Is there anything worse than going out for dinner on Valentine’s day? You’re lined up on tables of two like sardines in a can, there’s the pressure, oh the pressure, to gaze lovingly into each other’s eyes and dinner probably ends with a soggy molten chocolate lava cake. I’m much happier to take a rain check on dinner and stay home with some good food, good wine and maybe
netflix and chill snuggle up to watch the final series of The Americans on Amazon.
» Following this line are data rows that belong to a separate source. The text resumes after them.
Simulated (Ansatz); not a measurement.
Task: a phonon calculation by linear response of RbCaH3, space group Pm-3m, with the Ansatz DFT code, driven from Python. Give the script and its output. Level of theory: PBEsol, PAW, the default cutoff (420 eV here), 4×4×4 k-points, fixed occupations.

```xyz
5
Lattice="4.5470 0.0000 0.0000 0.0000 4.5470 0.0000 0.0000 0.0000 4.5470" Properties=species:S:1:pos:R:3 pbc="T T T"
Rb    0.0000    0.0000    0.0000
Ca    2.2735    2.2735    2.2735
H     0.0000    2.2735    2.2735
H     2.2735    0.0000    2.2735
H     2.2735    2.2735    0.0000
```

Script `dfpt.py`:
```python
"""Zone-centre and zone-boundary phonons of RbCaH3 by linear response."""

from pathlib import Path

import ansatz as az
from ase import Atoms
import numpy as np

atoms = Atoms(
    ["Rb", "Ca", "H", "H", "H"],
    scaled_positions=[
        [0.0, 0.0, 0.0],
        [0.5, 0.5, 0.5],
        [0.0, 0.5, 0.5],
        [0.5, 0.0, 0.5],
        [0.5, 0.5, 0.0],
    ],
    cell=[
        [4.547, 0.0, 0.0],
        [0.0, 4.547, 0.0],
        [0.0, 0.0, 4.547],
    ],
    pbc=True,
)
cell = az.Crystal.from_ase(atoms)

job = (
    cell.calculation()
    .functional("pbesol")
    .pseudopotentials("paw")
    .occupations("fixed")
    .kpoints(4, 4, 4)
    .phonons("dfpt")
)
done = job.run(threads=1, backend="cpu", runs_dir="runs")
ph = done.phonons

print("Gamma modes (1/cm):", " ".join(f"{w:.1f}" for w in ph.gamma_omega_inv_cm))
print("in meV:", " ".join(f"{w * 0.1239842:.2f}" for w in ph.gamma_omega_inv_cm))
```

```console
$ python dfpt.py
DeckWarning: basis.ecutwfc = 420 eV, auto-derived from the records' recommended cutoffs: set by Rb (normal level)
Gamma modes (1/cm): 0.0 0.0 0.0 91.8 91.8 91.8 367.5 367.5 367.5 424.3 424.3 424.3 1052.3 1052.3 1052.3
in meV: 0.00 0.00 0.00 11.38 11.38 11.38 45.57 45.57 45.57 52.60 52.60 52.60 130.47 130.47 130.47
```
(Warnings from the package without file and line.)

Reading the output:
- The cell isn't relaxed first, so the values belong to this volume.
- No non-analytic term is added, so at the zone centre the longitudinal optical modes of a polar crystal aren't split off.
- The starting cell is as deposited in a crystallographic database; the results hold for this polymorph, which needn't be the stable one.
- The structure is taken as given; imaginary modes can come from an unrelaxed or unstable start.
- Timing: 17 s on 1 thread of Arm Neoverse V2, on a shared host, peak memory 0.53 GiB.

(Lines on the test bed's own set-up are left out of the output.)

But don’t get me wrong, I’m not the Grinch of Valentine’s Day! I’ve been away all week at a conference so I thought I’d put a little more effort into my Valentine’s dinner with Paul. Ever since I became
obsessed interested in making fresh pasta last year, I’ve amassed quite the collection of ravioli cutters. When this one popped up in my “suggested for you” Amazon feed I clicked “buy”, click on image to get your own (affiliate link):
When it arrived, I was surprised at the size, it’s 3.5 inches wide which got me thinking about individual ravioli or raviolo. I remembered a Uovo da raviolo dish I’d eaten many years ago in Italy. Translucent fresh pasta sheets hid a bright yellow warm yet still runny egg yolk that broke perfectly when the raviolo was split with a fork.
First you make your fresh pasta, some Italian grocery stores sell fresh pasta sheets if you want to skip this step.
If you don’t have a kitchen scraper and you regularly make fresh pasta (or bake bread), then what are you waiting for? These gadgets clean up all sorts of worktop stickiness and can be used to easily cut dough into portions. Click on picture to get yours (affiliate link):
Then you make some kind of ricotta filing. Simplest was fresh ricotta, a little grated parmesan, salt and pepper for me. Mixed in a baggie to save on washing up (plus you can snip the end of your baggie to make a piping bag when you’re ready. You could also add sauteed chopped spinach or maybe finely diced and sauteed mushrooms.
I’ve always wanted to try making striped pasta and just happened to have a couple of beets in the fridge. I *should* have juiced them and just added a little of the beet juice to a small portion of the pasta but I decided that just grating a little fresh beet would work. There was no beet flavor and I kind of liked the speckled appearance.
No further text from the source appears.